Netanyahu then extended an offer to Bayit Yehudi, initially via the media, to separate from Yesh Atid and become a foundation member of the new government.
When this failed, in lieu of seeking to negotiate a solution to the draft with his natural allies, Netanyahu stunned the nation by announcing that that Hatnuah, the six seat party of failed politician Tzipi Livni, had become the first member of his proposed new government.
Livni had been Netanyahu’s most vicious and unrelenting adversary over the past four years, repeatedly describing him as a charlatan and a devious opponent of peace. Prior to the elections, she had sought to persuade former PM Ehud Olmert to join her party. Subsequently, she tried, unsuccessfully, to persuade Yesh Atid and the Labor Party to unite with her in a commitment not to partake in a government led by Netanyahu. The current hypocritical exchanges of political love between Tzipi Livni and Aryeh Deri of Shas serve to highlight the depths to which Livni was willing to stoop to make a deal.
From his side, Netanyahu who had explicitly vowed that Livni would never hold a position related to the peace process in his government, in addition to allotting her the Justice Ministry, appointed her leader of the government team to handle peace negotiations with the Palestinians. He even expressed a belief that she would revive the peace process.
As a climax to this brazen breach of undertakings, Livni’s number three, Amir Peretz, who had defected from the Labor Party because Shelley Yachimovitch was reluctant to unconditionally guarantee not to join a Netanyahu government, was mooted to be appointed Minister for the Environment.
Netanyahu’s impending coalition partners are likely to be the two haredi parties and the two-member Kadima party headed by Shaul Mofaz.
He will be gambling that Bayit Yehudi would oblige Bennett to terminate his alliance with Lapid and join the government. But if this fails to eventuate, he would remain with only 57 members, insufficient to form a government. His final fallback position would be to seduce Labor to join his government, which if realized, would result in the ultimate Alice in Wonderland government.
Netanyahu may reassure himself that due to the intransigency of the Palestinians, Livni’s negotiating role would be meaningless. He may also correctly anticipate that Livni would fulfill the role of Ehud Barak in the previous government and act as a fig leaf to those internationally who distrust him.

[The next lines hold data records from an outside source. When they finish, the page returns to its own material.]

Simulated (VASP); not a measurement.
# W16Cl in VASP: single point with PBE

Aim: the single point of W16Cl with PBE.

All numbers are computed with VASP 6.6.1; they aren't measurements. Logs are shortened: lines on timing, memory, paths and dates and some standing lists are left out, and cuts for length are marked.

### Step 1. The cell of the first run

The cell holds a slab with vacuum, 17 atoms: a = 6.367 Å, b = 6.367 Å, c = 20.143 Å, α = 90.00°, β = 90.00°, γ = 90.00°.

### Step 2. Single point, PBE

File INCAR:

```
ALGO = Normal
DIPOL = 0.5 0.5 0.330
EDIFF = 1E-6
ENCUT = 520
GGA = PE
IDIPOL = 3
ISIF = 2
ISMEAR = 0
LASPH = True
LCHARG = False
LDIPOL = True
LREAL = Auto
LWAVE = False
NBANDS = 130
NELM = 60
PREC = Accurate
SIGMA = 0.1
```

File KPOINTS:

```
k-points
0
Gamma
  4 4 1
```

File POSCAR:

But he could have achieved the same result by cooperating with Lapid, a much more natural and convincing ally, and provided Livni with a minor role or relegated her to the opposition.
Even if he cobbles the required numbers to create a government, its survival would be dependent on the ongoing support of Livni, Bayit Yehudi and the haredim and it would be unlikely to survive long.
At ensuing polls, Israelis, already contemptuous of their politicians, will have been further repulsed by the manner in which Netanyahu dumped his natural allies and engaged in such crass political expediency. Voters are also likely to display their rage at Netanyahu for his failure to have used this unique opportunity to resolve the long festering haredi issue. Likud in such an election could well encounter a similar fate as Kadima.
The sad aspect of this is that despite the intense media demonization of Netanyahu – of which the hysteria over his ice cream budget is merely the latest example – his previous four-year term of office was, by and large, successful and he displayed genuine leadership qualities.
He withstood the Obama onslaughts whilst retaining support of the U.S. Congress and American public. He singlehandedly transformed the Iranian nuclear threat into a global issue. And despite failure in the peace talks – entirely due to the Palestinian refusal to negotiate without preconditions – the level of terrorist activity during his term was at its lowest level since the intifada.
But over the past six months each of Netanyahu’s pre-electoral strategies has backfired. Time is now running out and if he continues in this manner, Yesh Atid could end up in the opposition. Should that happen and should the haredi imbroglio remain unresolved, Netanyahu’s legacy will be shattered. Even more critical, our nation will lack an effective government during these crucial times and we would soon face another round of elections which may result in the creation of a center left government for which Netanyahu would be entirely responsible.
The die is not yet cast. Our Prime Minister should immediately resume negotiations with Yesh Atid and Bayit Yehudi to create a broad national government which will enjoy the support of the vast majority of the nation and be enabled to effectively deal with the global and domestic issues facing us and act speedily in preperation for the impending visit to Israel of President Obama.
Isi Leibler lives in Jerusalem. He is a former president of the Executive Council of Australian Jewry.